Friday, January 16, 2009

The Best Cities - Smart People And Lots Of Fun Things To Do

Update 1/16/2009
And let's not forget great places to live need great places to relax.
Boston.com: How the city hurts your brain ...And what you can do about it

Traverse City has a good start in being a great small town. But it is not all the way there yet. Living here "feels" as though we're on the verge of either becoming a great place to live and an economic engine or a touristy follower-town.

What makes a place a nice place to visit usually makes it a nice place to live.

There have been some recent articles regarding what makes some cities always attractive and what a place needs to do to be more than a nice place to visit. What is comes down to is put together a lot of smart people and give them fun things to do.

Federal Reserve Bank of Philadelphia released a research paper titled City Beautiful (PDF).
...past studies have provided only indirect evidence of the importance of leisure amenities for urban development. In this paper we propose and validate the number of leisure trips to metropolitan statistical areas (MSAs) as a measure of consumers' revealed preferences for local leisure-oriented amenities. Population and employment growth in the 1990s was about 2 percent higher in an MSA with twice as many leisure visits: the third most important predictor of recent population growth in standardized terms. Moreover, this variable does a good job of forecasting out-of-sample growth for the period 2000-2006. “Beautiful cities” disproportionally attracted highly educated individuals and experienced faster housing price appreciation, especially in supply-inelastic markets. Investment by local government in new public recreational areas within an MSA was positively associated with higher subsequent city attractiveness. In contrast to the generally declining trends in the American central city, neighborhoods that were close to “central recreational districts” have experienced economic growth, albeit at the cost of minority displacement.

The researchers studied 15 variables to come to their conclusions:
  • Log Total
  • Employment in Tourism-Related Activities(1990)
  • Log Population
  • Log Number of Colleges
  • Poverty Rate
  • Log January Average Temperature (Average 1941-1970)
  • Log Average Annual Precipitation (1961-1990)
  • Share with Bachelors Degree
  • Share Workers in Manufacturing
  • Share Workers in Finance, Insurance, and Real Estate
  • Average Block-Group Distance to Park
  • Average Block-Group Distance to Recreation Sites
  • Log Historic Places per Capita
  • Coastal Share within a 10 km Radius
  • Mountain Land Share within a 10 km Radius


  • Boston.com has more on this research: Urban playground: As politicians weigh economic stimulus for cities, research suggests a surprising way to succeed: make it fun
    In their paper, Carlino and Saiz found a statistical correlation between the number of leisure visits to a metropolitan area and the growth of factors like population and housing values. They controlled to determine that the tourism itself wasn't causing the growth, and argue in their paper that people move to the cities for the same reason they visit as tourists. They also demonstrate that investment by local governments in such "recreational capital" - spending on parks, cultural institutions, sports facilities, and other public-private spaces - has succeeded in making cities like Charlotte and San Antonio more attractive to tourists. They compute that a 10 percent boost in such spending yields a 2.3 percent increase in leisure visits, and, if the correlation holds, will also increase growth.
    "If you have things that attract high-skilled, high-income individuals, they are more productive," said Carlino, an economist at the Federal Reserve Bank of Philadelphia. "They are the ones who are likely to start up new companies."

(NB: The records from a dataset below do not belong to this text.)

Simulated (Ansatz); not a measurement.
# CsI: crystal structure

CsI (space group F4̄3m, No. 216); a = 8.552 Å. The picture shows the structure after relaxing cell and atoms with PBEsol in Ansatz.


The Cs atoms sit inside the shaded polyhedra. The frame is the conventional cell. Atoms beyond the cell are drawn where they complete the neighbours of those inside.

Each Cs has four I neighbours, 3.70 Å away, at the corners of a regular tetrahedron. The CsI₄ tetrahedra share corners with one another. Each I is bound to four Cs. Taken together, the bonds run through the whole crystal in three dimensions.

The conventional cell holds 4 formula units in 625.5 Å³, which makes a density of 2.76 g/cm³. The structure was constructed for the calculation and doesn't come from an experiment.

    And in the NYT Exonmix blog an entry on why NYC continues to thrive: New York, New York: America’s Resilient City
    Homo sapiens are a social species; almost all of what we know we learn from each other. Dense cities, like New York, succeed when they take advantage of this fundamental aspect of our humanity. They thrive by enabling us to connect with each other, which then promotes learning and innovation. The current downturn will only increase the returns to being smart, and you get smart by hanging around smart people.


    The formula for a great city seems clear: create a city with a temperate climate near a coastline and with museums, colleges, parks, and downtown magnets -> create dense housing in an urban core -> smart people will come to the city -> human capital will make the city great.